Listing 2: CNN with single-level tiling

#### 2 BACKGROUND

Consider the CNN computation shown in Listing 1. Listing 2 shows a single-level tiled code for the computation, where five of the loops are tiled (excluding the stencil dimensions *Nr* and *Ns*, which are usually small prime numbers like 3, 5, 7 and are not tiled). In prior work [9], it was shown that the volume of data movement for the sequential execution of the tiled CNN code on a system with a single-level memory hierarchy could be analytically modeled as a function of the tile sizes and fast-memory capacity *M* as:

$$\begin{split} \cos t &= N_b N_k N_w N_h + N_k N_c N_r N_s N_w N_h N_b / (T_w T_h T_b) + \\ N_b N_c (\sigma_w T_w + N_r - 1) (\sigma_h T_h + N_s - 1) N_w N_h N_k / (T_w T_h T_k) \\ (\sigma_w T_w + N_r - 1) (\sigma_h T_h + N_s - 1) T_b T_c + T_w T_h T_b T_k + \\ N_r N_s T_k T_c &\leq M, T_i \leq N_i, i \in \{b, k, w, h, c\} \end{split} \tag{1}$$

The five tile loops in Listing 1 are fully permutable, and for each permutation, an analytical cost expression can be derived [9]. However, many permutations have exactly the same cost expression. Specifically, it can be shown (under some conditions) that the permutation of the outer four tile loops does not change the cost [9]. Further, the three indexes b,h,w are equivalent with respect to the data reuse characteristics and can be treated as a composite index that ranges over the product of the three indices. In the treatment below, we will use  $T_{bhw}$  to represent  $T_bT_hT_w$ , and these tile loops will always be treated as a contiguous band.
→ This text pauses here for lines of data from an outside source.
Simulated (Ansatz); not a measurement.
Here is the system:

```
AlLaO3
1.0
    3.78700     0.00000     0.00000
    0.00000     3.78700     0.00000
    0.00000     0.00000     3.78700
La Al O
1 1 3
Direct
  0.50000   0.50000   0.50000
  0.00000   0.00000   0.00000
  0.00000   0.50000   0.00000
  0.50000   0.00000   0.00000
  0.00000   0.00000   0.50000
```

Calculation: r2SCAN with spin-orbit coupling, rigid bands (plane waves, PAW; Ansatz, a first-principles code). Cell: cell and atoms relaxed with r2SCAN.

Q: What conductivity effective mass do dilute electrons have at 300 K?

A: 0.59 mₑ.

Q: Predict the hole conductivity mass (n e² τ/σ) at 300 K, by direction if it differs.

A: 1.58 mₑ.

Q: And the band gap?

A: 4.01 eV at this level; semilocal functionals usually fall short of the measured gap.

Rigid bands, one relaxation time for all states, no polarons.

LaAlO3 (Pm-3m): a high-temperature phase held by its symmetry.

# 2.1 Parallel CNN: Global Virtual Memory

First, we consider data-movement optimization for CNN for a parallel system with P processors, each with private local memory of capacity M, and a shared virtual global memory. Each processor can perform copy-in or copy-out of blocks of tensors to/from the virtual global memory to local memory. All computations are performed on data present in local memory, interspersed with data movement of blocks of data between local memory and the virtual global memory.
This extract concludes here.